The Scottish government has said it "cannot support" underground coal gasification, after a new report raised environmental concerns.
Energy minister Paul Wheelhouse told MSPs that the gas extraction technique "poses numerous and serious environmental risks".
He said it would have "no place in Scotland's energy mix at this time".
Green groups welcomed the news, but the Conservatives said they were "deeply disappointed".
Mr Wheelhouse said separate reports on hydraulic fracturing, or fracking, would be published after the parliamentary recess, with a consultation on that technique to follow.
UCG is a method of extracting gas from coal seams that are too deep underground to be mined using traditional techniques.

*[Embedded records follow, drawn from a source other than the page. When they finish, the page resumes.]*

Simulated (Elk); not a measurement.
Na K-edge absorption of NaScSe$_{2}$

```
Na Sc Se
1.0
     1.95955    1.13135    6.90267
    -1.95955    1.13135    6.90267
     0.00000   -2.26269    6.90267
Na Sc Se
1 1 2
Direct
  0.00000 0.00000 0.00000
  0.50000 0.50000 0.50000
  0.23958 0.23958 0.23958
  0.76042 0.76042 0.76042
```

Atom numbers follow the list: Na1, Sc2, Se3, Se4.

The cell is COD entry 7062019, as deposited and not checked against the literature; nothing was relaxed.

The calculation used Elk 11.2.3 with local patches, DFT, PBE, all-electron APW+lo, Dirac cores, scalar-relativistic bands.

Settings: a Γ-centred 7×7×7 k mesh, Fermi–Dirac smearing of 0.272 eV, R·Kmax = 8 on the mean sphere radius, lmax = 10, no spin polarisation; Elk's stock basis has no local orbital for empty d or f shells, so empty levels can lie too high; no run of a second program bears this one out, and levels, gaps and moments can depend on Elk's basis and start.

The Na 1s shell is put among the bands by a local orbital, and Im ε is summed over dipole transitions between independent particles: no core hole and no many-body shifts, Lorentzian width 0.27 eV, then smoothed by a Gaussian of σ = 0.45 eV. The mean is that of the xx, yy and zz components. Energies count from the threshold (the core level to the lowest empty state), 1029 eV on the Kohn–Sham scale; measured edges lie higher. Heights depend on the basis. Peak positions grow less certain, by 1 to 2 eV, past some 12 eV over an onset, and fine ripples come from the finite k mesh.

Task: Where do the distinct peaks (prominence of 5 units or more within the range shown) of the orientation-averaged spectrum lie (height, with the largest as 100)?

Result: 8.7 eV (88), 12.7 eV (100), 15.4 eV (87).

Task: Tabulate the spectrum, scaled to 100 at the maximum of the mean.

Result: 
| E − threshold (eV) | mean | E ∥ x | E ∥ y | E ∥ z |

Energy firm Cluff Natural Resources had planned to build the UK's first deep offshore UCG plant at Kincardine in Fife, which would have extracted gas from coal seams under the Firth of Forth.
But the plans were on hold while the Scottish government waited for an independent examination of the technique from Professor Campbell Gemmell of Glasgow University.
UCG licences in the Firth of Forth and Solway Firth were also held by firm Five Quarter, although the company collapsed earlier this year.
Prof Gemmell's report said it would appear logical "to progress toward a ban" of UCG, due to a history of incidents of pollution elsewhere and risks of impacting on greenhouse gas emissions.
Mr Wheelhouse said: "Having considered the report in detail, it is the Scottish government's view that UCG poses numerous and serious environmental risks and, on that basis, the Scottish government cannot support this technology.
"Accordingly, UCG will have no place in Scotland's energy mix at this time."
The Scottish government said it would continue to use planning powers available to it to ensure UCG applications do not receive planning or environmental permission.
The minister has also written to the UK government to request that it issues no further licences for the technique in Scotland, and asking for existing licences to be revoked.
A moratorium on UCG had been imposed last year alongside a wider one covering fracking techniques, which still remains in force
What is underground coal gasification?
The UCG process has been around since the 19th Century, but is only now becoming commercially viable thanks largely to technological developments and the rising price of gas.
Its supporters argue it is a new and cleaner way of extracting the estimated 85% of the world's coal reserves that are too deep to mine using traditional techniques.
- The process involves pumping oxygen and steam through a small borehole into the coal seam to produce a small and controlled combustion.
- Unlike coal-bed methane, therefore, the actual coal is converted from a solid state into gas.
- The hydrogen, methane, carbon monoxide and CO2 are then siphoned off through a second borehole.
According to Dr Harry Bradbury, founder and chief executive of UK company Five-Quarter, this process results in 20% of the CO2 produced from traditional coal mining.
But environmental campaigners have claimed UCG is a risky and experimental technique, with a "very chequered history" around the world.
The move was welcomed by green groups and some political parties.
Friends of the Earth Scotland said the decision was "a victory for people power".
Head of campaigns Mary Church said: "Setting coal seams alight under two of our major Firths was always a reckless idea and today the Government has listened to communities and put an end to this risky industry."
And WWF Scotland said it was "great news for the environment", voicing hopes that ministers would also ban fracking.
For Scottish Labour, Claudia Beamish welcomed the move and also called for all other unconventional extraction techniques to be banned.
Green MSP Mark Ruskell said the government had validated the concerns of communities, calling for amendments to planning policy to make the block legally watertight.
And Lib Dem Liam McArthur said allowing UCG "would have been a backward step as we work to cut emissions".
But the Scottish Conservatives said they were "deeply disappointed" by the move, with energy spokesman Alexander Burnett calling it "yet another missed opportunity".
He said: "These technologies could create thousands of jobs, boost the economy and lower future energy bills.
"The SNP is at great pains to say how different fracking and UCG are - perhaps their biggest similarity is the SNP's dogmatic objection to them both.
"If we don't start embracing these technologies, we risk getting left behind altogether."
And Cluff Natural Resources said it was "obviously disappointing", noting that "we have no doubt that UCG will be developed elsewhere in the world and the opportunity for Scotland to benefit from first mover advantage will have been lost".
The news comes on the same day as the UK government gave the go-ahead for horizontal fracking in Lancashire, in what is seen as a landmark ruling for the shale gas industry.
Communities Secretary Sajid Javid has approved plans for fracking at Cuadrilla's Preston New Road site at Little Plumpton in Lancashire.
But second site, Roseacre Wood, has not yet been given the green light amid concerns over the impact on the area.